Goldwater's opposition to civil rights in the 1960s is one reason black voters make up the base of the Democratic Party today. (Roughly 90 percent supported Clinton this past November).

But, on election night, Suarez, who voted for Hillary Clinton, never witnessed that Goldwater moment. Instead, he found himself surrounded by people he described as "Trump Hispanics" at a party for a local Republican candidate.

"It certainly was more than I would have thought," Suarez said. "I was surprised to see it."

Suarez miscalculated, but so did a lot of analysts.

Maybe the big lesson from 2016 is that a solid number of Latinos are conservative, and they will consistently vote for Republicans. Roughly 30 percent of Hispanics chose a Republican candidate in each of the last three election cycles.

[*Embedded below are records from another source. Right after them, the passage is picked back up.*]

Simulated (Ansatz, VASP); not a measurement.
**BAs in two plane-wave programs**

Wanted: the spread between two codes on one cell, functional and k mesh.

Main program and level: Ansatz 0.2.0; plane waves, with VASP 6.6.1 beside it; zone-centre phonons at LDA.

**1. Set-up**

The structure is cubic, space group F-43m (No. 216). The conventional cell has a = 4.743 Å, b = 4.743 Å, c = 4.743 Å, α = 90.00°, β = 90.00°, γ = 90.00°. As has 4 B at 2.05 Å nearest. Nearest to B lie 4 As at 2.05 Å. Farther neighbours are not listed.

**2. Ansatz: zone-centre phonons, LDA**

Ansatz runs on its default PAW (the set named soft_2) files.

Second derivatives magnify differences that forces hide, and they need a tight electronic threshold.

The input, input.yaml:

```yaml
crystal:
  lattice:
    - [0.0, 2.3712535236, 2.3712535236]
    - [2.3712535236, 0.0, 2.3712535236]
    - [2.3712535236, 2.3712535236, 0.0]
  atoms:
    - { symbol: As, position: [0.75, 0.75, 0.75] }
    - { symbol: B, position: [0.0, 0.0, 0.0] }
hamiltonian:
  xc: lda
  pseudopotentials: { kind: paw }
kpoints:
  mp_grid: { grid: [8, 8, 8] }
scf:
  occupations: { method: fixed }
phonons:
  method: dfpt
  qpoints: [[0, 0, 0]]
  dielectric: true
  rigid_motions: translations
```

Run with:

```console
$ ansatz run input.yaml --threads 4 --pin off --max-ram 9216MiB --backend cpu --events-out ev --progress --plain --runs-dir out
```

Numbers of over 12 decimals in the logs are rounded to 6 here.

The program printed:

According to the official exit poll, Trump performed roughly on par with Republican Mitt Romney, capturing 28 percent of the Latino vote, though that number is up for debate. Most notably, the polling firm Latino Decisions conducted an Election Eve poll that showed only 18 percent of Latinos chose Trump. (Two of the primary analysts with Latino Decisions — Matt Barreto and Gary Segura — did polling for the Clinton campaign though they were walled off from the firm's work during the campaign).

Frankly, regardless of which statistic is correct — 28 percent or 18 — the truth is that a substantial number of Hispanics voted for Trump.

And one major reason is religion.

"For most Latinos, not only Hispanic evangelicals, family values are important, social values are important," said Pastor Mario Bramnick, a Trump surrogate from South Florida.

"There was this real skew toward religious liberties in the last eight years of the Obama administration," Bramnick said. "And, Mr. Trump said, 'You guys are losing your right to speak,' and he said, 'If I become president ... you will have your right to speak like everybody else.'"

Trump made a concerted effort to reach out to Latino conservative Christians, creating a Hispanic advisory council and meeting with ministers. Both of his sons visited Latino congregations on the final Sunday before the election.

And, presumably, at least some of this outreach paid off.

"So, I ended up voting for Donald Trump 'cause I thought he was closer to the values that I have," said 23-year-old Joseph Adorno with a sigh. And then he added, "I mean, he's obviously not perfect."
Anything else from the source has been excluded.